You know, but you don’t. You know in your head, but not in your heart.
And God is gracious nonetheless.
So often, God has not given me what I wanted. Despite knowing in my head that He loves me, I believed that He didn’t know/didn’t care/didn’t see/didn’t understand why He really should say “yes” instead.
I could look at it from a human/teacher perspective and see why “no” would be both necessary and beneficial, but at times, I could not for the life of me see why He wouldn’t give me my own way.
To look back now on just the last 10 years- the years since I graduated from high school and went to a university I didn’t want to attend in a state too hot for my taste by myself- is to see a little bit of why God’s “no” was so kind, even if I didn’t feel it. So many details of my experiences have prepared me for the next adventure.
Moving alone to ASU means I’ve already done the away-from-your-family thing, though not like this.
Finishing my degree means having a profession to use in ministry to missionary kids.
Five years of teaching experience means less anxiety professionally, time to teach kids with various needs, learning with different administrators, and more.

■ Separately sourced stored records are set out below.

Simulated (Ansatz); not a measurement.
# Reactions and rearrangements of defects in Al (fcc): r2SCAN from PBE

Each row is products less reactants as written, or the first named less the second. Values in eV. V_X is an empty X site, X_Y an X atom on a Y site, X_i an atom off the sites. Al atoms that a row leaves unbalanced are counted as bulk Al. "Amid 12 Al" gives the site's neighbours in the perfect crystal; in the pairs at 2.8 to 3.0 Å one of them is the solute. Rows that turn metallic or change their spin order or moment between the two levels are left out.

Interviewing in January to join One Challenge means less time to raise support. That means that I am just more sure it is God, not me, making it happen!
There are many more details, but suffice it to say that I am so grateful that my loving Father didn’t say “yes” a moment earlier. His ways may be hard to understand at times, but His wisdom and love are unsurpassable.
To be sure, there will be more times to hear “no” in the future; likely, I will not understand. But I do believe a little more, deep in my heart, that God is gracious.